Advanced disk paramters

GabrieleV · Dec 21, 2015

Hello,
I've read this article:
http://blogs.igalia.com/berto/2015/...formance-in-qemu-2-5-with-the-qcow2-l2-cache/
I would like to do some test using the -disk parameter l2-cache-size: is there a way to pass from proxmox this disk parameter ?
I see in man vm.conf that there are specific options, but didn't find out how to pass parameters specific to the disk images.

Thank you,
GV

dietmar · Dec 21, 2015

There is currently no way to set that. IMHO such things should be set by the framework automatically. Anyways, I would accept patches...

GabrieleV · Dec 21, 2015

I'll try on the command line ... if it's like stated in the article, may be useful to have such a feature. I'll let you know.

Thank you for your reply,
GV

zetasyanthis · Oct 18, 2018

Following up on this long-idle thread... I've been running some experiments on Centos 7 and Proxmox (both using virsh under the hood) on top of NVMe drives. Seems to be pretty consistent that setting this value properly can result in a 4x increase in IOPS. Is there any way currently to set this option while creating a block device for a VM?

Lucio Magini · Nov 15, 2018

Tuning the Qcow L2 cache parameter seems to be very important for just "normal" Qcow disk sizes...

This is good explanation of the issue i copy and past from blogs.igalia.com/berto/2015/12/17/improving-disk-io-performance-in-qemu-2-5-with-the-qcow2-l2-cache/

A qcow2 file is organized in units of constant size called clusters. The virtual disk seen by the guest is also divided into guest clusters of the same size. QEMU defaults to 64KB clusters, but a different value can be specified when creating a new image:

qemu-img create -f qcow2 -o cluster_size=128K hd.qcow2 4G

In order to map the virtual disk as seen by the guest to the qcow2 image in the host, the qcow2 image contains a set of tables organized in a two-level structure. These are called the L1 and L2 tables.

There is one single L1 table per disk image. This table is small and is always kept in memory.

There can be many L2 tables, depending on how much space has been allocated in the image. Each table is one cluster in size. In order to read or write data to the virtual disk, QEMU needs to read its corresponding L2 table to find out where that data is located. Since reading the table for each I/O operation can be expensive, QEMU keeps a cache of L2 tables in memory to speed up disk access.
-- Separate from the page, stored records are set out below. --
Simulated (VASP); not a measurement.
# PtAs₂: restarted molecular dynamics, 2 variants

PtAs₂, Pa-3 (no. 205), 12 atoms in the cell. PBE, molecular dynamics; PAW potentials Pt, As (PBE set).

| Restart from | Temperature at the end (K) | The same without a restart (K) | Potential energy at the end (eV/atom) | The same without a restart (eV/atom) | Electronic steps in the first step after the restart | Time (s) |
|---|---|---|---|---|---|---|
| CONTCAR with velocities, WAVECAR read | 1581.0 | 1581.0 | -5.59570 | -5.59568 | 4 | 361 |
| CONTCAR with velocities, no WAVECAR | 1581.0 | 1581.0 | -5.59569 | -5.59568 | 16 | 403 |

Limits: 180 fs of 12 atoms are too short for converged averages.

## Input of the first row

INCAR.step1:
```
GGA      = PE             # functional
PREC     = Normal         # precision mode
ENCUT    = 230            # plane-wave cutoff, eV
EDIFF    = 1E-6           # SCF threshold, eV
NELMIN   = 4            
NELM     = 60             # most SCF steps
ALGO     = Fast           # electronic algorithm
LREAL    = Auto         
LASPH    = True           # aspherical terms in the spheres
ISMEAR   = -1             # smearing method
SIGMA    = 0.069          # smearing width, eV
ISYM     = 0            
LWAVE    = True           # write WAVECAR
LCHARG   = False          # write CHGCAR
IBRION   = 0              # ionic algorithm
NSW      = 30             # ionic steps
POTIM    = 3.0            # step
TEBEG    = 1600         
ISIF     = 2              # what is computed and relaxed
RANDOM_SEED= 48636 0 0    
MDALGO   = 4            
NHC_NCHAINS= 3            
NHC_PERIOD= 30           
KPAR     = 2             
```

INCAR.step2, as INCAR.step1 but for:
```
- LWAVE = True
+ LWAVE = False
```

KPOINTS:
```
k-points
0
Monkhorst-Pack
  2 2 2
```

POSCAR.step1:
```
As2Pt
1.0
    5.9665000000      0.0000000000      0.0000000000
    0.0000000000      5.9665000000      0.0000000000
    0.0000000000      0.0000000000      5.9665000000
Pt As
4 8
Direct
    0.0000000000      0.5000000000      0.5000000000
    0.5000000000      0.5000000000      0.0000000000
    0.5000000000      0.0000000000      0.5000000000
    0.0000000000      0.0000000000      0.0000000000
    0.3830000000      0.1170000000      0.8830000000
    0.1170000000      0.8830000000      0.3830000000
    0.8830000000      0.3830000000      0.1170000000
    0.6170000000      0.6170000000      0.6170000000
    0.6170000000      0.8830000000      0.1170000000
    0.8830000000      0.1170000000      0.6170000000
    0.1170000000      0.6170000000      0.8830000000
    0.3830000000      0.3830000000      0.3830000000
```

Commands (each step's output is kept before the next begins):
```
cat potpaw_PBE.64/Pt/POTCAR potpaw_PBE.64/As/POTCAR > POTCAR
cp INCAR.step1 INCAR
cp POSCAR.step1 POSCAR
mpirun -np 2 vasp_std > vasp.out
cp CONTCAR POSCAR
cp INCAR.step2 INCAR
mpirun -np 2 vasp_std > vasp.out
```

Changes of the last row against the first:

The L2 cache can have a dramatic impact on performance. As an example, here’s the number of I/O operations per second that I get with random read requests in a fully populated 20GB disk image:

L2 CACHE SIZE AVERAGE IOPS
1 MB 5100
1,5 MB 7300
2 MB 12700
2,5 MB 63600

In order to choose the cache size we need to know how it relates to the amount of allocated space.
The amount of virtual disk that can be mapped by the L2 cache (in bytes) is:

disk_size = l2_cache_size * cluster_size / 8

With the default values for cluster_size (64KB) that is

disk_size = l2_cache_size * 8192

So in order to have a cache that can cover n GB of disk space with the default cluster size we need

l2_cache_size = disk_size_GB * 131072

QEMU has a default L2 cache of 1MB (1048576 bytes) so using the formulas we’ve just seen we have 1048576 / 131072 = 8 GB of virtual disk covered by that cache. This means that if the size of your virtual disk is larger than 8 GB you can speed up disk access by increasing the size of the L2 cache. Otherwise you’ll be fine with the defaults.

How to configure the cache size
Cache sizes can be configured using the -drive option in the command-line, or the ‘blockdev-add‘ QMP command.

There are three options available, and all of them take bytes:

l2-cache-size: maximum size of the L2 table cache
refcount-cache-size: maximum size of the refcount block cache
cache-size: maximum size of both caches combined

There are two things that need to be taken into account:

Both the L2 and refcount block caches must have a size that is a multiple of the cluster size.
If you only set one of the options above, QEMU will automatically adjust the others so that the L2 cache is 4 times bigger than the refcount cache.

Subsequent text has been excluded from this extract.